This fixes a critical mmap_sem lock leak that leads to deadlock when a
page fault with FAULT_FLAG_RETRY_NOWAIT encounters a fatal signal.
The Bug Scenario:
=================
When get_user_pages() is called with FOLL_NOWAIT flag (e.g., from
direct I/O or certain network operations), it sets both
FAULT_FLAG_ALLOW_RETRY and FAULT_FLAG_RETRY_NOWAIT.
The page fault path calls __lock_page_or_retry() which has special
handling for FAULT_FLAG_RETRY_NOWAIT (mm/filemap.c:1025-1026):
if (flags & FAULT_FLAG_RETRY_NOWAIT)
return 0; /* Lock NOT released! */
This returns 0 (page not locked) but mmap_sem is STILL HELD, as
documented by the explicit "CAUTION" comment at line 1022.
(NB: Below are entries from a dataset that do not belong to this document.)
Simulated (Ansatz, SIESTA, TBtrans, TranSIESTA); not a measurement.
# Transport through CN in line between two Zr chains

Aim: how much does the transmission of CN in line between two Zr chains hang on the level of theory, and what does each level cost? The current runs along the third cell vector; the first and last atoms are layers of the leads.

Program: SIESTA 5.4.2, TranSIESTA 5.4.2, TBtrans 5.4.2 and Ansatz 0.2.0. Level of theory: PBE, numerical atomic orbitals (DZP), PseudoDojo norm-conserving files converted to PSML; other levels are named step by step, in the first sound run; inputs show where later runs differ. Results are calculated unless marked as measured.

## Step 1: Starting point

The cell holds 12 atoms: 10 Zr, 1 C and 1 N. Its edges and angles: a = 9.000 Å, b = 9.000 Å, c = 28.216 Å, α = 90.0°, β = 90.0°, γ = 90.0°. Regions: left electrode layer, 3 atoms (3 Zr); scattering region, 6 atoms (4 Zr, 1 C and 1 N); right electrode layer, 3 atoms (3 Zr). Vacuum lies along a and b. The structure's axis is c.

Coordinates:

The fault handler then sets VM_FAULT_RETRY and returns. When
__do_page_fault() sees VM_FAULT_RETRY with a fatal signal pending,
it incorrectly assumes the lock was already released (line 1318
comment: "the mmap_sem has already been released") and returns to
userspace or calls no_context() without releasing the lock.
Result: Process continues with mmap_sem held, leading to deadlock on
the next page fault or mmap_sem operation.
The Correct Pattern:
====================
The proper handling is documented in fs/userfaultfd.c:331-333:
"If FAULT_FLAG_ALLOW_RETRY is set, the mmap_sem must be released
before returning VM_FAULT_RETRY only if FAULT_FLAG_RETRY_NOWAIT
is not set."
And implemented at lines 444-483:
ret = VM_FAULT_RETRY;
if (vmf->flags & FAULT_FLAG_RETRY_NOWAIT)
goto out; /* Return WITHOUT releasing lock */
/* ... */
up_read(&mm->mmap_sem); /* Release only in non-NOWAIT case */
The Fix:
========
Before returning to userspace or calling no_context(), explicitly
check if FAULT_FLAG_RETRY_NOWAIT was set. If yes, release mmap_sem
that was left held by __lock_page_or_retry().
The release is needed in both paths:
- Userspace: Cannot return with kernel lock held
- no_context(): May return via fixup_exception() for kernel faults
(e.g., copy_from_user), and cannot continue with lock held
This matches the semantic contract documented in userfaultfd.c.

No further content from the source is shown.